In 2020, a man disgruntled with U.S. District Judge Esther Salas came to her New Jersey home disguised as a deliveryman and fatally shot her 20-year-old son while wounding her husband. New Jersey officials responded later that year by enacting a law that exempted the home addresses of current or retired judges, prosecutors and law enforcement officers from disclosure under public records laws. The measure, called Daniel’s Law in honor of the judge’s son, also allowed covered officials to ask businesses or individuals to remove their home addresses from internet sites they control.

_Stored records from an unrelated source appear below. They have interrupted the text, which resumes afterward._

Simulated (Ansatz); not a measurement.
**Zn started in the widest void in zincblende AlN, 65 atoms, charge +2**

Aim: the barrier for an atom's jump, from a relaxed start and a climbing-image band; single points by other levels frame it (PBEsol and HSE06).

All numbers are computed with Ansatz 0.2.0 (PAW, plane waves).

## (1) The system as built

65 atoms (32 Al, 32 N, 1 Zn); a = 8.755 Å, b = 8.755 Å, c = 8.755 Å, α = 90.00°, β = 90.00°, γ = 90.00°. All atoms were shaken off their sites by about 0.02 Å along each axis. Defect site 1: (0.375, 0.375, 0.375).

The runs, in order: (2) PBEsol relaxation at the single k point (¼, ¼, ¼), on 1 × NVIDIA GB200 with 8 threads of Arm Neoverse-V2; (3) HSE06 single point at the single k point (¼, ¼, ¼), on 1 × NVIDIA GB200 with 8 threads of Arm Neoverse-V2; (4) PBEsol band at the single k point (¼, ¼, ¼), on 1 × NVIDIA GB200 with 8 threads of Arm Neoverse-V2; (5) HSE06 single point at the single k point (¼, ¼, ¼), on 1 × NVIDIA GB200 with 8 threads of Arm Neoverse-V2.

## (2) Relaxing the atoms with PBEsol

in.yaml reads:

Though some states already had similar laws, the New Jersey case provided an impetus for action elsewhere. Most states now have laws prohibiting governmental entities from disclosing the home addresses of at least some public employees, with judges among the most commonly protected, according to research by Jodie Gil, an associate journalism professor at Southern Connecticut State University.
A study panel of the Uniform Law Commission, a nonprofit organization that drafts potential legislation for state lawmakers, plans to recommend this spring that a common policy be drafted to exclude judges’ home addresses and certain personal information from public-record disclosures, said Vince DeLiberato, director of Pennsylvania’s Legislative Reference Bureau and chair of the study panel. The policy also could include an option to shield information for other public officials facing threats, he said.
Meanwhile, states are pressing forward with their own information-exemption laws for certain officials.
The Missouri Senate recently voted 30-1 for legislation that allows judges and prosecutors to request that their home addresses, phone numbers, personal email addresses, marital status, children’s identities and other information be removed from public display. The shield would apply not only to government records and websites but also to privately run sites such as online phone directories and internet search engines. That bill is now pending in the House.